Dataset Download and Pre-processing

PairFlow: Closed-Form Source-Target Coupling for Few-Step Generation in Discrete Flow Models

Mingue Park* · Jisung Hwang* · Seungwoo Yoo* · Kyeongmin Yeo · Minhyuk Sung

(* Equal Contribution)

KAIST

ICLR 2026

TL;DR

PairFlow is a teacher-free acceleration framework for Discrete Flow Models that builds source–target training pairs via a closed-form inversion/backward velocity, so the model learns straighter, few-step paths. It’s cheap (≈0.2–1.7% of full training compute) yet improves few-step sampling and can even strengthen the base model for later distillation.

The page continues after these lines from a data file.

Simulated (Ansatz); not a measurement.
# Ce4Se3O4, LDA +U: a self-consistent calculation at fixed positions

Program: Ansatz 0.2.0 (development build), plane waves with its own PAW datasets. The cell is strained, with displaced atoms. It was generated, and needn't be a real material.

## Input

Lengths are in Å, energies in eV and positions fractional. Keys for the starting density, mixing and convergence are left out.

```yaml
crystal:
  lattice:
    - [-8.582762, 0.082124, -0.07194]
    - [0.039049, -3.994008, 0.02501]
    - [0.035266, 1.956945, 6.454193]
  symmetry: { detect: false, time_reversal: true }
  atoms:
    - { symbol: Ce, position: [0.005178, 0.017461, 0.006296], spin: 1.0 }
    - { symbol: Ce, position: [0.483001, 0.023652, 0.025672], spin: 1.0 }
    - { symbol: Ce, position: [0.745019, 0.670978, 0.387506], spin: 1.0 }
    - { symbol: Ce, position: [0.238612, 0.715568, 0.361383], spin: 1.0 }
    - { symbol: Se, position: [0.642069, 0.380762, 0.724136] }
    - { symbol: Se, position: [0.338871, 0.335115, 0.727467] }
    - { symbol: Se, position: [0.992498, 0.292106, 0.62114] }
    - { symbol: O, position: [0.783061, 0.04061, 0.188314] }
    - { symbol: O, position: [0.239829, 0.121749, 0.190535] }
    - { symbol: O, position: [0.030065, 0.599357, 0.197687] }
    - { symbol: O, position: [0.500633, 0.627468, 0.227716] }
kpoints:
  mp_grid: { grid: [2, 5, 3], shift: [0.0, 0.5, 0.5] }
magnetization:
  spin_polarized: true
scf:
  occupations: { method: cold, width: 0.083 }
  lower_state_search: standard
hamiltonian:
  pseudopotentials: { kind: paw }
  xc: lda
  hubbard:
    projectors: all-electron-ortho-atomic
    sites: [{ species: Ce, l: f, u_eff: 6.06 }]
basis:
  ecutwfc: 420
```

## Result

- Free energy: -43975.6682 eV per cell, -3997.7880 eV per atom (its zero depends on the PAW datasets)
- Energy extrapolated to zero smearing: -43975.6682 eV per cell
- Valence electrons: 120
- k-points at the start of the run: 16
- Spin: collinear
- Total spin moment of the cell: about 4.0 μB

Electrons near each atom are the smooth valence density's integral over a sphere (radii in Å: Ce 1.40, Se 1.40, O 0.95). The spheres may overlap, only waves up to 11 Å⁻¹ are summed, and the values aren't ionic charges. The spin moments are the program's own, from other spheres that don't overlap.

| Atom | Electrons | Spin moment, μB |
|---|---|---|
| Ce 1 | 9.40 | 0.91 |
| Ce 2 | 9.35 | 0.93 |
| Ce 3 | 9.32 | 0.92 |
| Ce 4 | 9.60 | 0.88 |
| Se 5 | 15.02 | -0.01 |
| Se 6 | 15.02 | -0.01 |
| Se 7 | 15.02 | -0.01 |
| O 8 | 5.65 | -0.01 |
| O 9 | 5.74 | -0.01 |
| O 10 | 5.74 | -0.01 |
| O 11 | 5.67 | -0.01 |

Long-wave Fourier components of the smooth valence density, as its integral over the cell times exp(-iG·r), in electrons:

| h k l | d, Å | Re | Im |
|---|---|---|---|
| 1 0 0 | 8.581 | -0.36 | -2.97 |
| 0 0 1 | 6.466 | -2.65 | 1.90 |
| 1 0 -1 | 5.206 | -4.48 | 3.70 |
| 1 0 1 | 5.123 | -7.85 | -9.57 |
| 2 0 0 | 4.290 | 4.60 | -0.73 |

Environment and Requirements

Tested Environment

Python: 3.12
CUDA: 12.4
GPU: Tested on NVIDIA RTX 3090 and RTX A6000

Installation

conda create -n pairflow python=3.12
conda activate pairflow
conda install nvidia/label/cuda-12.4.0::cuda-toolkit
pip install -r requirements.txt
pip install flash_attn==2.7.4.post1
pip install rdkit pytorch_image_generation_metrics pillow

# Install local CUDA extension
cd df_cuda
pip install -e .
cd ..

Dataset Download and Pre-processing

In the commands below, <DATASET> is one of: qm9, zinc-250k, mnist-binary, cifar-10.

1. Dataset Download & Parsing

This script downloads the dataset and parses it into tokenized sequences.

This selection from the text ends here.